Our Events

Members’ Room Event

Susan Nagel, Patriotism and Profit: Washington, Hamilton, Schuyler & the Rivalry for America's Capital City

Thursday, November 18, 2021 - 6:00 PM | Members' Room | open to the public | $15 per person | registration required

The untold story of how America’s beloved first president, George Washington, borrowed, leveraged, and coerced his way into masterminding the key land purchase of the American era, which led to the creation of the nation’s capital city.

Contrary to the popular historical record, Thomas Jefferson was not even a minor player at The Dinner Table Bargain, now known as The Compromise of 1790. The real protagonists of the Dinner Table Bargain were President George Washington and New York Senator Philip Schuyler, who engaged in the battle that would separate our financial capital from our political seat of power. Washington and Schuyler’s dueling ambitions provoked an intense decades-long rivalry and a protracted crusade for the location of the new empire city. Alexander Hamilton, son-in-law to Schuyler and surrogate son to George Washington, was helplessly caught in the middle.

This invigorating narrative vividly depicts New York City when it was the nation’s seat of government. Susan Nagel captures the spirit, speech, and sensibility of the era in full and entertaining form—and readers will get to know the city’s eighteenth-century movers, shakers, and power brokers, who are as colorful and fascinating as their counterparts today. Delicious political intrigue and scandalous gossip between the three competing alpha personalities—George Washington, Philip Schuyler, and Alexander Hamilton—make this a powerful and resonant history, reminding us that our Founding Fathers were brilliant but often flawed human beings.

They were avaricious, passionate, and visionary. They loved, hated, sacrificed, and aspired. Even their most vicious qualities are part of the reason why, for better or worse, the United States became the premier modern empire, born from figures carving their legacies into history.

Not only the dramatic story of how America’s beloved first president George Washington created the nation’s capital city, Patriotism & Profit serves as timely exposé on issues facing America today, revealing the origins behind some of our nation’s most pressing problems.

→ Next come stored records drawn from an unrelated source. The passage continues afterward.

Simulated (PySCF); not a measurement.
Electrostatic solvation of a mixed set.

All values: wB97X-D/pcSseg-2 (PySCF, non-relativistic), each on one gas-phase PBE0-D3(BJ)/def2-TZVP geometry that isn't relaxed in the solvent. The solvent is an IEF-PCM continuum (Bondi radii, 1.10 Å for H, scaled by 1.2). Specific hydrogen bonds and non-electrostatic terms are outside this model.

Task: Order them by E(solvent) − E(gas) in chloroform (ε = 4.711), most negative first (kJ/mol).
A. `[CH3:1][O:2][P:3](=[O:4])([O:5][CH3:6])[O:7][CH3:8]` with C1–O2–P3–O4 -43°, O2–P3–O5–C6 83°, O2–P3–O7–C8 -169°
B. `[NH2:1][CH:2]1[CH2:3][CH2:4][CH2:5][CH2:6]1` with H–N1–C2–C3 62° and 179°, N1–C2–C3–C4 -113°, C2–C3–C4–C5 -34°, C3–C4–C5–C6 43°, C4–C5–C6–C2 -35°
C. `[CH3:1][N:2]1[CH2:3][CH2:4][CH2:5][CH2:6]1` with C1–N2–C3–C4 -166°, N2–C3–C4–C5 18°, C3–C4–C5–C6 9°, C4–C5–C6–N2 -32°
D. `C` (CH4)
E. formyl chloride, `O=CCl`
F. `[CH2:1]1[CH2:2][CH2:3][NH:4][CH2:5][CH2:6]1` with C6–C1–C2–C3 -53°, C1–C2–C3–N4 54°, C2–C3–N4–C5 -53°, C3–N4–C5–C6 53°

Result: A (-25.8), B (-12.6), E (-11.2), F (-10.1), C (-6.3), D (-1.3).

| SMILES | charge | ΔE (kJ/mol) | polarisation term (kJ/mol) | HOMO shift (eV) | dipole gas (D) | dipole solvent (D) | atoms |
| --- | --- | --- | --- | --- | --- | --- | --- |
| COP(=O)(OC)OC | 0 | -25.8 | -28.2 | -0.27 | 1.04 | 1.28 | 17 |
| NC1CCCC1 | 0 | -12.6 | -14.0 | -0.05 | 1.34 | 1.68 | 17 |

Susan Nagel is the author of Marie-Therese, Child of Terror and Mistress of the Elgin Marbles as well as a critically acclaimed book on the novels of Jean Giraudoux. She has written for the stage, screen, and Town and Country. For many years, she was a professor in the humanities department at Marymount Manhattan College.


This is a Henry S.F. Cooper Jr. Lecture on Early American History and Literature.